Re: [PATCH v2 05/13] sched: Enable SD_BALANCE_WAKE for asymmetric capacity systems

From: Morten Rasmussen
Date: Mon Jul 11 2016 - 06:35:50 EST

On Mon, Jul 11, 2016 at 12:04:49PM +0200, Peter Zijlstra wrote:
> On Wed, Jun 22, 2016 at 06:03:16PM +0100, Morten Rasmussen wrote:
> > Systems with the SD_ASYM_CPUCAPACITY flag set indicate that sched_groups
> > at this level or below do not include cpus of all capacities available
> > (e.g. group containing little-only or big-only cpus in big.LITTLE
> > systems). It is therefore necessary to put in more effort in finding an
> > appropriate cpu at task wake-up by enabling balancing at wake-up
> > --- a/kernel/sched/core.c
> > +++ b/kernel/sched/core.c
> > @@ -6397,6 +6397,9 @@ sd_init(struct sched_domain_topology_level *tl, int cpu)
> > * Convert topological properties into behaviour.
> > */
> >
> > + if (sd->flags & SD_ASYM_CPUCAPACITY)
> > + sd->flags |= SD_BALANCE_WAKE;
> > +
> So I'm a bit confused on the exact requirements for this; as also per
> the previous patch.
> Should all sched domains get BALANCE_WAKE if one (typically the top)
> domain has ASYM_CAP set?
> The previous patch set it on the actual asym one and one below that, but
> what if there's more levels below that? Imagine ARM gaining SMT or
> somesuch. Should not then that level also get BALANCE_WAKE in order to
> 'correctly' place light/heavy tasks?
> IOW, are you trying to fudge the behaviour semantics by creating 'weird'
> ASYM_CAP rules instead of having a more complex behaviour rule here?

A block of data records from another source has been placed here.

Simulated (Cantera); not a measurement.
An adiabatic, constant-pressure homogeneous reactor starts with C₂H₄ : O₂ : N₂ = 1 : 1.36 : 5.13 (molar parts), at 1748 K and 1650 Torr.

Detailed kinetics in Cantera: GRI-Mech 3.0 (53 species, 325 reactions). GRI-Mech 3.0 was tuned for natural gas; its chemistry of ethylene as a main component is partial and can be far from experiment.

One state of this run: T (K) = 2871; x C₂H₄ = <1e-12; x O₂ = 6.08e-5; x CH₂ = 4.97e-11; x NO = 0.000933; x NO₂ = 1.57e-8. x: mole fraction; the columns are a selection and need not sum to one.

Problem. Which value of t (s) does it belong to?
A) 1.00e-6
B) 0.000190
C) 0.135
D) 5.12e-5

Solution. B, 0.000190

That is one possible way of describing it :-)

The proposed semantic is to set ASYM_CAP at all levels starting from the
bottom up until you have sched_groups containing all types of cpus
available in the system, or reach the top level.

The fundamental reason for this weird semantics is that we somehow need
to know at the lower levels, which may be capacity symmetric, if we need
to consider balancing at a higher level to see the asymmetry or not.

If the flag isn't set bottom up we need some other way of knowing if the
system is asymmetric, or we would have to go look for the flag further
up the sched_domain hierarchy each time.

I'm not saying this is the perfect solution, I'm happy to discuss

The example in the previous patch has the flag set on both levels, as we
have two clusters of different cpus and therefore have to go to the top
so 'see' all the types of cpus we have in the system.

If you add SMT, you would add a third level at the bottom with
ASYM_CAP set as well as you still have to balance at top level to have
the full range of choice of cpu type.

Should someone build a system with multiple big.LITTLE cluster pairs and
essentially add another sched_domain level on top, then that level
should _not_ have the ASYM_CAP flag set. The sched_groups at this level
would span both big and little cpus of the cluster pair so there is
little reason to expand the search scope at wake-up further.

I hope that makes sense.